I have a standalone Spark running on a virtual machine on my computer. Spark Streaming gets data from Kafka, saves it onto an HBase table, then processes it and saves the result to another table.
Spark Batch queries the table of processed results for the latest entry and uses data from there to determine which data to query from the unprocessed data table. The batch job has an infinite while loop making the batch restart once it finishes. Both it and the streaming job have the scheduler set to fair.
I have a client app that runs all these things in proper order by streaming generated information into Kafka first and then launching a separate thread for the streaming layer, after that for the batch after a certain delay.
My issue is that streaming runs and doesn't complain, using 2 of the 3 provided cores, but when the batch job starts, the stream says it's running, but the HBase tables show clearly that while the batch jobs are writing to their table, the streaming jobs don't write anything. Also, the streaming logs pause while this all happens.

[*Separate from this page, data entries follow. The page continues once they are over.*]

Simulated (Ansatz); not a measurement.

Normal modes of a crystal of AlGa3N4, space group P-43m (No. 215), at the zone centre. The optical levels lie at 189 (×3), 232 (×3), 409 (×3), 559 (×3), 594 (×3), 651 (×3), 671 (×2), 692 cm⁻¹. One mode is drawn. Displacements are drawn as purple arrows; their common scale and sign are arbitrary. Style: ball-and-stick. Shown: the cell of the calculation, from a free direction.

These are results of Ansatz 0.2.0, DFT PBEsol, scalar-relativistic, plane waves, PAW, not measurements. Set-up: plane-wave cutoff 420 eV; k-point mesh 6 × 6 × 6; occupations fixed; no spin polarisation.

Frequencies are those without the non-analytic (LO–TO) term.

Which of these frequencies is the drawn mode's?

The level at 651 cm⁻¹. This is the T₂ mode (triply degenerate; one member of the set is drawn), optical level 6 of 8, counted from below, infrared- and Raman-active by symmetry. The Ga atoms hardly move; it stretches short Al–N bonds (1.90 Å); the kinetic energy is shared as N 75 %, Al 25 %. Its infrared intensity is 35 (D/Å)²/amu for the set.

The way I set up the threads to be run is like this:
Runnable batch = new Runnable() {
@Override
public void run() {
try {
Lambda.startBatch(lowBoundary, highBoundary);
} catch (Exception e) {
e.printStackTrace();
}
}
};
Thread batchThread = new Thread(batch);
batchThread.start();
The starting of batch and streaming are done through ProcessBuilder like this:
public static void startBatch(String low, String high) throws Exception {
// Specify executable path
String sparkSubmit = "/home/lambda/Spark/bin/spark-submit";
// Describe the process to be run
ProcessBuilder batch = new ProcessBuilder(sparkSubmit,
"--class", "batch.Batch", "--master",
"spark://dissertation:7077",
"/home/lambda/Downloads/Lambda/target/lambda-1.0-jar-with-dependencies.jar",
low, high);
// Start the batch layer
batch.start();
}
Does anyone have an idea on why that's happening? I'm suspecting it's just Spark not managing the tasks like I want them to, but have no idea what to do about it.